Zuraida: Be extra sensitive of US CBP Forced Labour rule


THE Plantation Industries and Commodities Ministry (MPIC) is advising industry players to be extra sensitive to the US Customs and Border Protection (CBP) Forced Labour Regulations to circumvent Withhold Release Orders (WROs) pitfalls. 

This followed the CBP’s recent clarification to the Malaysian media how it derived evidence of forced labour allegations and how it pursued its investigations that led to products from six Malaysian firms still being prevented from entering the US market after being slapped with WROs.

MPIC Minister Datuk Zuraida Kamaruddin (picture) said while her ministry did not intend to dispute this prerogative, the allegations were unfair and biased as they were based on remote or third-party evidence.

However, she said, the US enforcement agencies had the prerogative to take action based on what at that time was considered to be the information they obtained.

“Restrictions on the entry of Malaysian palm oil and palm oil products (and after that, rubber gloves) are only based on allegations of forced labour made by NGOs and other groups.

“Nevertheless, CBP in detailing the route taken and the next action against some companies has stated that its investigation is done based on information, analysis and reasonable assumptions.

“In this regard, Malaysian palm oil and palm oil-related products may have to compete directly with soybean oil, where the US is the world’s leading producer and second-highest exporter,” she said in a statement today.

Zuraida added that Malaysian industry players especially in the labour-intensive plantation and rubber sheath sectors need to take into account the sensitivity of CBP and find an action plan so that WROs are not imposed again on allegations of forced labour.

She said her ministry appreciated the efforts of the Malaysian Rubber Glove Manufacturers Association (Margma) to work with CBP on the governance of foreign and local labour issues.

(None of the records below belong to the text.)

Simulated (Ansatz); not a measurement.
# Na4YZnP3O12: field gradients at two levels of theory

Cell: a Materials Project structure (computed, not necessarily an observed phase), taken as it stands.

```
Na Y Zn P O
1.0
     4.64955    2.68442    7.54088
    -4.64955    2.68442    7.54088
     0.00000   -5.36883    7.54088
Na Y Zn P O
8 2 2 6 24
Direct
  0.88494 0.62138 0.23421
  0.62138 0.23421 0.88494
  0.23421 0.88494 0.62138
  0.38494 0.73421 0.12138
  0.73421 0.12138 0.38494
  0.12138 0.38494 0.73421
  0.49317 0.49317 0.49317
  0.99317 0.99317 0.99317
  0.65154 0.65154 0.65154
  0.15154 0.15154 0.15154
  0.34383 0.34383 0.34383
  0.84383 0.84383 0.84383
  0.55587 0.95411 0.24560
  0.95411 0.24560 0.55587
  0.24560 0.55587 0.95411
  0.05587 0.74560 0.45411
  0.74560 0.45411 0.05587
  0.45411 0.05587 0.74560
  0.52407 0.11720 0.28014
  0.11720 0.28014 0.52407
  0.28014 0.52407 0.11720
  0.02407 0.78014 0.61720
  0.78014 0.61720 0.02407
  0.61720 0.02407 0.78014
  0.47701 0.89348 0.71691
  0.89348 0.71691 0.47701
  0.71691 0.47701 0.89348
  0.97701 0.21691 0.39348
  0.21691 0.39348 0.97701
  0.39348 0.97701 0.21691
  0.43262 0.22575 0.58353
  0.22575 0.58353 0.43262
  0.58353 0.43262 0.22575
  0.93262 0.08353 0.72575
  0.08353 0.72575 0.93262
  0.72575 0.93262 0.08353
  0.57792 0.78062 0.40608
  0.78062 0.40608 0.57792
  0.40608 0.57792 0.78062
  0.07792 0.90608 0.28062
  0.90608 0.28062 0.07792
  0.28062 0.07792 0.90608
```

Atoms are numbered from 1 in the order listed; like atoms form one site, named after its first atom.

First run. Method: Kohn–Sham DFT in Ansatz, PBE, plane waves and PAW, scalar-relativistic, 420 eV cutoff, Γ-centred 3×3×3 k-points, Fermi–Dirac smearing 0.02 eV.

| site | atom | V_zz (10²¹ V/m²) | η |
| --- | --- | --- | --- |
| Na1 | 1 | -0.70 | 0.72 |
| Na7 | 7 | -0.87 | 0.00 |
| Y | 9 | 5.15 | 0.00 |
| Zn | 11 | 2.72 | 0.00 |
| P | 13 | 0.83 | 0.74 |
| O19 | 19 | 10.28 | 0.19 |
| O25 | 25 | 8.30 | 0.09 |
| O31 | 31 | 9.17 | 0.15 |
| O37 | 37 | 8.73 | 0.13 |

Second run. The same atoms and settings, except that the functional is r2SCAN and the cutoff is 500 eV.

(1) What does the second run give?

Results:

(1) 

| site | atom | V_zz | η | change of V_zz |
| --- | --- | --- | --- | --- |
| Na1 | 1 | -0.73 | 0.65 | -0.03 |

“It is understood that Margma has spearheaded such efforts since 2018 when it upheld a zero-debt policy and also initiated remedial actions that every member needs to take to separate them from the stigma of forced labour, using 11 International Labour Organisation (ILO) guidelines.

“Margma has also formed an Environment, Social and Governance unit and a taskforce to educate and make members of the association and their employees aware of the 11 ILO guidelines on forced labour.

“This active effort is done through cooperation with the ILO and the US, UK and European Union embassies as well as high commissions in Malaysia,” Zuraida added.

On June 2, two US CBP officials admitted that the legal threshold required to issue a WRO against any company is “fairly low”.

They also admitted that the agency does not consult or seek explanation from the companies involved, prior to issuing the WROs. However, they confirmed that a WRO can be issued as long as there are “reasonable suspicions” as required by the US law.